Ambitous Icaruses didn't get us heavier-than-air flight; sustained investment in a series of societies that supported educated middle classes over years of technological development did. The key wasn't the "obvious" straight line of gluing wings to your arms, it took a few decades of people literally spinning their (bike) wheels. Ironically, the sky was the limit only once the ceiling was lowered.
If you think you are part of that top percentage or even if you think that the union is not representing your interests, tough luck. It is illegal to quit or reorganize like-minded individuals to form your own that better represents you. To reform the union you need to get 50% of the members to vote for change instead of just forming a new, smaller organization that represents your interests.
This is in contrast to many European unions where you can choose to join because you think they provide worthwhile benefits. Or you can choose to not join because it does not. Unions need to compete on benefits to their members and are thus incentivized to provide better benefits.
Legal representation is probably the main exception. Other benefits you could just pay on your own, but unions are the easiest way to get access to lawyers specialized in labor issues, and they will often represent you for free.
The bigger difference between American and European unions is that Europe tends to treat union membership as sensitive personal information. Your employer has no legitimate reason to know whether you are a union member, and it's not allowed to ask. The union is also generally not allowed to tell its members which of their colleagues are members. Many of the issues surrounding American unions just disappear when union membership has no impact on your daily job.
Reading up on this has been eye-opening, they didn't teach much about it in school, except maybe a paragraph in the history textbook about the Ludlow Massacre. They don't mention at all the IWW or other leftist unions from the 1910s and 20s. If they mention the Taft–Hartley Act, they don't talk about how it targeted "communist" union leaders, and left "capitalist" unions alone.
You had guilds in the middle ages, and that worked well to serve the primarily agrarian feudal society. Unions worked well in a rapidly industrializing country with little to no enshrined worker protections or rights. We saw measured, direct, positive change. But the last 30 years or so, I can't really say the same has happened. In fact, some of the most unionized sectors have seen the most degradation. Blame who you will (I've heard it all in this point), but the main take away is its not working. Maybe its time for a new structure for this modern, post industrial society.

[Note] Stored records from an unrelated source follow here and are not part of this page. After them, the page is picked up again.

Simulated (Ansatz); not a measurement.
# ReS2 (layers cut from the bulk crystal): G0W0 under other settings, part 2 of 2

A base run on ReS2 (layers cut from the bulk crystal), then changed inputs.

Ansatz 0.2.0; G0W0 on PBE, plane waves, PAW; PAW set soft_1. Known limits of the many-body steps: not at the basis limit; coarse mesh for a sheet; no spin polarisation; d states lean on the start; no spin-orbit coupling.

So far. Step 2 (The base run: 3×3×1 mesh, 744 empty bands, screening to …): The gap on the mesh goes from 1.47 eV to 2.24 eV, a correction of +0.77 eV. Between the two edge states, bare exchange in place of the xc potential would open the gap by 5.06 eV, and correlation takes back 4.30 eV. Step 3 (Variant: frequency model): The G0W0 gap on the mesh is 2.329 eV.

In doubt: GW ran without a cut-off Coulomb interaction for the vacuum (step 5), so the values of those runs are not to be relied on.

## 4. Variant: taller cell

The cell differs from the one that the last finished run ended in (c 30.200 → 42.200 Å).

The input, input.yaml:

I think people tend to fixate on the worker-to-worker differences inside of unions. Yes, that is the most visible part of a union when in place, and at least in the US has valid arguments about meritocracy.
What is missed when limiting the scope to just that is the population-level abuses of workers that no amount of meritocracy will fix. When corporations engage in collusion against workers (now common and nearly unpunished in the US) the top-level wages are suppressed industry wide.
The whole pay band alignment that comes out of that undermines the meritocracy argument, and doesn't even begin to address the wage-fixing that has gone almost unchecked in tech for decades[1,2]. As a merited employee, you might have more options to where you can go, but it won't protect you from predatory hiring/layoff cycles and it certainly won't guarantee that you'll receive a truly competitive wage.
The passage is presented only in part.